I see inflation as an insidious tax on human labour, an inescapable bondage akin to slavery.
Further, I would say the hidden "profit" taken by the issuing private banks for the privilege of printing our money supply seems to be used to further corrupt societies, pillage resources in the form of "black budgets" financing coups, hidden agendas, and starting wars to control the diminishing resource base.
As sovereign peoples, we should not be charged to use a means of exchange. If we taught children how money is created in schools, I believe the corrupt system would be dismantled within a generation!
7/30/09, 3:08 AM
tom said...
7/30/09, 3:44 AM
DIYer said...
While entropy always increases, and while energy is conserrved, the tertiary economy does not necessarily obey either of these rules.
We may soon discover that it can cease to exist altogether, while the primary and secondary economies continue in some form.
7/30/09, 4:40 AM
Shadowfax said...
I have been reading a lot about plasma and the electric universe.
The electric universe explains what we see in the sky without resorting to things like the big bang,expansion,dark matter,dark energy and black holes.
7/30/09, 5:39 AM
James Andrix said...
The sun is not being powered by the energy of its collapse, and it's lifetime output will be quite a bit greater than that energy. It's using potential nuclear energy. On average, it's energy production at every second is enough to keep it's outer mass from falling back in on itself due to gravity, plus the light and heat output.
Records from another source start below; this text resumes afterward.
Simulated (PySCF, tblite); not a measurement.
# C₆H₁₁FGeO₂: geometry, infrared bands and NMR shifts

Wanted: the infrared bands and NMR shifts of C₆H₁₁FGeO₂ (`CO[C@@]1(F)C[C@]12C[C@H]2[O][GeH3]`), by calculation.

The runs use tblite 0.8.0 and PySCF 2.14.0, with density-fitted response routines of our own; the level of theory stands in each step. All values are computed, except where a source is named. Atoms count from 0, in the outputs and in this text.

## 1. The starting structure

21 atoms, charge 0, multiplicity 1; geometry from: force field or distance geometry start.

And for better or worse nuclear fission is another concentrated energy source we have access to.
7/30/09, 7:35 AM
Robert said...
Your best so far of a very substantial body of work. You're getting to the marrow. I have to read it a few more times (along with the comments), think some more and then maybe I can write an insightful comment. I hope you continue to read these after the end of the week. It'll take some reflection.
Right now, I'm unfortunately a wage slave and the people who own my computer are paying me to do other things with it.
7/30/09, 9:01 AM
John Millen said...
The second law may serve as a useful analogy for considering the workings of money, but metaphysics rather than Newtonian mechanics is probably the approach with the best prospect of success in understanding the tertiary economy.
7/30/09, 11:33 AM
Seaweed Shark said...
While this is, strictly speaking, likely to be true, you flit past the term "our current civilization" a bit quickly. You've acknowledged that compared to the amount of energy streaming out of our sun into space, any concentration of energy on planet earth is a miniscule eddy. Which suggests that other or larger eddies could be stimulated on the edges of that vast stream. By this logic it becomes quite possible--given enough patience and time and know-how--to concentrate enough of some diffuse form of solar energy (OTEC, tidal, whatever), to concentrate some fuel, leverage that, build larger capture mechanisms and so on. If you can generate a net gain--even a small one--on a human scale, you can eventually get where you want to go, just as a man can cover a thousand miles by walking.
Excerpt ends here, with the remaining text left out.